10 Things You’ll Learn By Doing The CELTA

At last, a guest piece to save me from the endless list of links that this blog is turning into! Many thanks to James Taylor, TEFLer in Belgium, blogger at http://www.theteacherjames.blogspot.com/ and writer of the much anticipated first TEFL.net review of the Global series.

“If you look online, there is a huge range of EFL teacher training courses available, but most of them, unfortunately, will not deliver what they promise. When I decided I needed training, there was only one serious option for me, The Certificate in English Language Teaching to Adults (CELTA), administered by the University of Cambridge. Being British, it seemed the logical choice (I’m sure there is a good American equivalent), and at that price, I expected something great. It didn’t disappoint. But what exactly did I gain from taking the course, and what can you expect if you decide to sign up yourself?

1) That if you want to be good, it’s not as easy as you think.

Sure, your friend who went backpacking to Thailand said it was great fun and the kids were awesome and it was easy money, and he was probably right. But if you want to be good, then you’re going to have to work and go through the experience of failed classes with bored faces staring back at you as it all falls apart around you. You can’t avoid it, but once you’ve got through the other side, it truly is the best feeling. The CELTA makes you aware of how complex this teaching game can be, and if you find this interesting, then it looks good for you.
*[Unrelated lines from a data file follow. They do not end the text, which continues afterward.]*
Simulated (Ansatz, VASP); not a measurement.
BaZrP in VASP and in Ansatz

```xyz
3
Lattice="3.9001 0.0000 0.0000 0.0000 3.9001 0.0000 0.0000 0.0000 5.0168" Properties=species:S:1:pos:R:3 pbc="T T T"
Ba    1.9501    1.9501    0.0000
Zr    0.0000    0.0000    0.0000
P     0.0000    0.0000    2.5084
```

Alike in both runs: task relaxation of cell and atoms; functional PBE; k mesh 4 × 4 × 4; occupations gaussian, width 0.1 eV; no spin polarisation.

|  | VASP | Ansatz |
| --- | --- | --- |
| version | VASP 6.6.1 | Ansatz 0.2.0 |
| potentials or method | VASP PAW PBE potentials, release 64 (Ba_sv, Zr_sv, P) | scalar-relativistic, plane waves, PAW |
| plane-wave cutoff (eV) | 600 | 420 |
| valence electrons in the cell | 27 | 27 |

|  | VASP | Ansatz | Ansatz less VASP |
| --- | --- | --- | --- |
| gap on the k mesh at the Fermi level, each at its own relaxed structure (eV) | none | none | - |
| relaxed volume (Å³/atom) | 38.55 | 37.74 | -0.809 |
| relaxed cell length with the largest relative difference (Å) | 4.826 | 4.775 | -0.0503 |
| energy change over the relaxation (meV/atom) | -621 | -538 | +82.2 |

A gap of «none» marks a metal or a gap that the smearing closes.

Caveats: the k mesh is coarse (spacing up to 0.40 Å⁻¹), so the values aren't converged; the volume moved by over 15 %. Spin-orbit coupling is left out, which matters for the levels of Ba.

2) You will learn how to lesson plan.

New or old, teachers haven’t lesson planned until they’ve done a course like this. You are required to hand in detailed plans, breaking your class down into tiny chunks. You will also have to anticipate problems, justify materials, profile the class, identify your primary and secondary aims and so on. In reality, you’ll never plan like this again (unless you do a DELTA), but by forcing you to do this, it makes you aware of the minutiae of your lesson and you’ll begin to question and evaluate things you hadn’t even considered before.

3) You’ll find out who Scott Thornbury is.

His name adorns your mandatory CELTA handbook, and this may be just the introduction you need to a world of quality writers and a professional learning network. If you haven’t investigated it yet, wait until you’ve qualified (you probably won’t know what we’re on about otherwise) and look his name up on Twitter. It was my path into a PLN that has changed my teaching forever. Just don’t do it now, it’ll put you off!

4) You’ll discover what a CCQ is.

And what eliciting is. And what drills are. And how correction can be hot or cold. Trust me, you need to know.

5) If you’ve taught before, you’ll find out that you are not the finished article.

The course is designed for novice teachers, but in reality, many experienced teachers take the course because they think they need the qualification. On my course at the British Council in Seoul, every trainee was working as a teacher at the time. Subsequently, there is a temptation for some people to turn up at the building and think “I know what I’m doing, I’ll just get through the next month and get my certificate.” Those people, if they’ve got an ounce of humility, will discover pretty quickly that they still have a lot to learn, and if they don’t accept it, then they’ll never be more than a mediocre teacher.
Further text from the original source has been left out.